ODLIVE on Vanishing Labour

Summary of ODLIVE

Optimal Distribution of Labour and Income under Vanishing demand for Labour (ODLIVE) turned out to be analysable in the most straightforward fashion in an imaginary "utopian" institutional set up. In this set up, free trade in coupons of labour certificates results in exactly that value of ratio of wages to unemployment benefits (the "relative wage") which is required by the conditions for maintaining optimality. Optimality means that the resulting relative wage (a wage-transfer income ratio) is such that there is neither involuntary unemployment nor involuntary employment. It is hoped that the austere abstractions made in ODLIVE give some idea of the economic force that job preference would have in our real world, if job preference (low and high) would be released from its moral and legal chains and allowed to reveal itself, like any other economic good we may or may not desire, on a free market; and of the force it already has in reality, where it is now every day operative in disguise.

Under vanishing demand for labour, ODLIVE implies the following conditions for maintaining optimality:

1. If average job preference increases then ceteris paribus relative wages should decrease.

2. If gross wage per head decreases then ceteris paribus relative wages should decrease if employment is higher than 50%. (If employment is lower than 50%, relative wages should increase).

3. If demand for labour decreases, then ceteris paribus relative wages should decrease.
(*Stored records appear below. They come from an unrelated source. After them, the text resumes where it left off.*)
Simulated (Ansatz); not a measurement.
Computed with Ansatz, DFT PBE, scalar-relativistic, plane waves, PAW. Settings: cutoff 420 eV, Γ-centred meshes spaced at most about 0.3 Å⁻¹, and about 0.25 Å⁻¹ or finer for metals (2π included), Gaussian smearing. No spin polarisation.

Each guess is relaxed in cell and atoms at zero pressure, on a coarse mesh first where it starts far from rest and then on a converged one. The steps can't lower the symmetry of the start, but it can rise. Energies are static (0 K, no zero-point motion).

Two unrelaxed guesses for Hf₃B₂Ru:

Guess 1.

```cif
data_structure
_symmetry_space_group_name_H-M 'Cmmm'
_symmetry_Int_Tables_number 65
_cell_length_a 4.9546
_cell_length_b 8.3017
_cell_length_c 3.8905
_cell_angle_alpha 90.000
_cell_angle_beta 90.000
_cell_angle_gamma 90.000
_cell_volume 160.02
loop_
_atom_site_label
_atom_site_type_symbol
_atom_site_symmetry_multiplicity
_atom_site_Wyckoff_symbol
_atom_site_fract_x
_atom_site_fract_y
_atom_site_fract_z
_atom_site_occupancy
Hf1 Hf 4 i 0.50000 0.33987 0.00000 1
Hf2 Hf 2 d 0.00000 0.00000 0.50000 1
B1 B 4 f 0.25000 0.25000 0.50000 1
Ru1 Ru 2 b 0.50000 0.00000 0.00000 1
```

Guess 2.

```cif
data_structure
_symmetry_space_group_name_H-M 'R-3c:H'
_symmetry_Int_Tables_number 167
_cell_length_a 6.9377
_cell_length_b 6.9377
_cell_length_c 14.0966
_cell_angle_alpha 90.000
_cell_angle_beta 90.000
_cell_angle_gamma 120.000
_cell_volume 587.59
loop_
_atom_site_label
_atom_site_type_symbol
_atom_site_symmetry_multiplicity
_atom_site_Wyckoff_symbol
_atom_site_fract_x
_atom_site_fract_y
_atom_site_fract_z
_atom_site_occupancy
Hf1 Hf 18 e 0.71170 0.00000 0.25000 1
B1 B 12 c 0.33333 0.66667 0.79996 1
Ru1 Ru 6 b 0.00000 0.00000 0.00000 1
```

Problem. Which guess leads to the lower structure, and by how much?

Under these rules, it seems, society could spread both all the desired and all the undesired aspects of labour in such a way over the people as to minimize tension. This method, the free market, is thoroughly familiar to us. The object traded there, the right to work might be something we will have to get used to. But we could, couldn't we? Of course, one may deny altogether the relevance of ODLIVE by maintaining that vanishing demand for labour is not at all our future. That such denials often are inspired by fear and not knowing what to think of a future with vanishing demand for human labour can be readily seen because advocates of a bright future for human employment are often completely unwilling even to leave their conviction for a while to investigate the possibility analysed in this article. What harm can it do? If this article can help us to help others to diminish that fear, some progress has been made. Robert Musil's dictum "If there is a sense for reality their must be a sense for possiblity" suggests the relevance of the question: "Where there is no sense for possibility, can there be a sense for reality?"